Some Flower Children Weren't....................

     I was raised by the counter culture, I believe in peace and love and random acts of kindness, and spirituality as opposed to religion.  I know there are other people my age, who have been through some serious weirdness.  I knew them, a few of them.  I grew up on 4 different "communes" and in a large van traveling through the US and Mexico.  I'm not saying it was horror, I had some great times and a good education.

     I can't be eloquent about this,  psychodelic drugs can really screw a kid up.  Death and violence isn't such a great idea either.  I did learn that there was a nasty side to the sixties and early seventies.  The weird sex was not as bad as the psychodelics and bizzare punishments, or the spooky satanic crap.  (they didn't know it was satanic.)  I was beaten, but never sexually abused by my family or anyone that I knew.  The LSD during the late sixties was real, not the stricnine laden crap that's floating around today.  I heard colors and saw sounds, I covered 20 feet in one step, I walked in clouds and sat down on a literally red hot burning wood stove.  I jumped up and down on the chest of a dead guy, because my ------- said it would bring him back to life.  I saw every imaginable sex act that could be done between a man and a woman, or a woman and a woman.  No one forced me to look, it just happened around me, and for some reason the other possible combination never occured, I had a vague idea of collective conscienceness, uuuuh, before I was ten.  I guzzled a big green bottle of wine at a "barn party"  while every one stood around chanting, "super kid. super kid. superkid"  Later, they took a picture of me laying on a pile of hay with my eyes rolled back in my head and flies and puke all over me.  I did chocolate mescaline, real Tiajuana meth, (methadrine) Ouaxacan Mushrooms, LSD, the Owelsly, Leary, Sandos kind, and of course weed, (they called me "two toke tito".) 

     I hope I don't sound like I'm whining, I came through ok, I don't think I have ptsd.  They weren't evil, just irresponsible.  I just can't help but wonder if thats how I got my wires frayed. "organic brain damage due to head trauma and poly-substance abuse"  That's the other thing, I can't help but get defensive when they lay this drug abuse thing on me.  I could just hear my self saying, Ah gee, no thanks###, that might upset my brain chemistry."

     I went into the service like a good boy, and when I went back to some of these memory zones, some had already decided I was a basket case.  My moms' husband was scared of me becuase an old family friend said I would definitly be insane due to the circumstances of my upbringing.  One day I asked my sister why she didn't seem to like me, and she said, "becuase you were raised by ###### "  

     In a lot of situations I've been judged for things I had no control over, and it's caused me some grief.  I just wonder who I might have been,??   I am happy with who I am, and I've been cured of any bitterness and resentment,,(inner healing)  It took a while.  I guess my point is, the psyches of children are so tender and vulnerable, people should consider that when they interact, and 99% do!  Things have really changed in the last 40 years. Now it's the TV and video games eh?  Garbage in, garbage out.

puck61 puck61
51-55, M
6 Responses May 10, 2007

You've got to write a book. It's amazing, the things you have to say. Just incredible.

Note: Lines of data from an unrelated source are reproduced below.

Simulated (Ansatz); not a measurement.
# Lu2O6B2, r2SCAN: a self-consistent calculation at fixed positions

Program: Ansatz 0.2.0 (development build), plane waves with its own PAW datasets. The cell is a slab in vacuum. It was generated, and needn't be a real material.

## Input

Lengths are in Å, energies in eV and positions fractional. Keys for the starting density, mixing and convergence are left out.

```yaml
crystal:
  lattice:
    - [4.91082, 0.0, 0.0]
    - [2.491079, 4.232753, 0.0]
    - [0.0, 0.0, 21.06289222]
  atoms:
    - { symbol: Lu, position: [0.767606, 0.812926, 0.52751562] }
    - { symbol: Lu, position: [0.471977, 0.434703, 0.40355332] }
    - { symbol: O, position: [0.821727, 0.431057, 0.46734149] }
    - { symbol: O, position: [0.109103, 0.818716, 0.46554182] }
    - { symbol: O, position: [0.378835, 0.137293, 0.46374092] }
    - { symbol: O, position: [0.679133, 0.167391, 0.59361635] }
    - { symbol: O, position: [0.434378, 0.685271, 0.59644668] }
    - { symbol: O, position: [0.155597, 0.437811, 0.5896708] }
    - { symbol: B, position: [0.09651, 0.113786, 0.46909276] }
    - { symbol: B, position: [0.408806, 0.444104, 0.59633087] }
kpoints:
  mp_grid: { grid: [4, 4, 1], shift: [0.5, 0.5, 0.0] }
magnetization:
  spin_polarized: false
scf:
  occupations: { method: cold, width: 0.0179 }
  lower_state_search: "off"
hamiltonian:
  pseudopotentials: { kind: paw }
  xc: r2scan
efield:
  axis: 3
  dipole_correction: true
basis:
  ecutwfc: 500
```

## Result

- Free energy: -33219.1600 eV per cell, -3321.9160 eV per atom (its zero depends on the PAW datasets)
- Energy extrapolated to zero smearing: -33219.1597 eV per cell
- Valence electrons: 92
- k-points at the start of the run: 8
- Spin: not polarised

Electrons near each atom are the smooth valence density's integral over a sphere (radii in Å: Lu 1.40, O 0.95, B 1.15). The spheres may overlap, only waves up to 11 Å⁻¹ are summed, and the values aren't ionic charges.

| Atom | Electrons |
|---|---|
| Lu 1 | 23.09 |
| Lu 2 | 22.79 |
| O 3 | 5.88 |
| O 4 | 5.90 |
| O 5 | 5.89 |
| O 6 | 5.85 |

Thanks for your comment, SweetbriarPoet. I am trying to write that book. I'm having a slow go at it , though.

Wow you have some amazing stories. And, yes, you've turned out wonderfully. Have you ever thought about writing a book? I would love to hear your life sometime. (I mean, if you don't mind talking about it, of course.) People's differences really interest me, and you seem like a very interesting person.

Very interesting read. You are right, at the end there, these days its TV and video games. A whole different drug. Good job on the inner healing. It can be a hard road.

Where have you been lately??

To go through what you had to endure and to come out like you did is an accomplishment in itself. Be proud of who you are, this world is way too judgemental.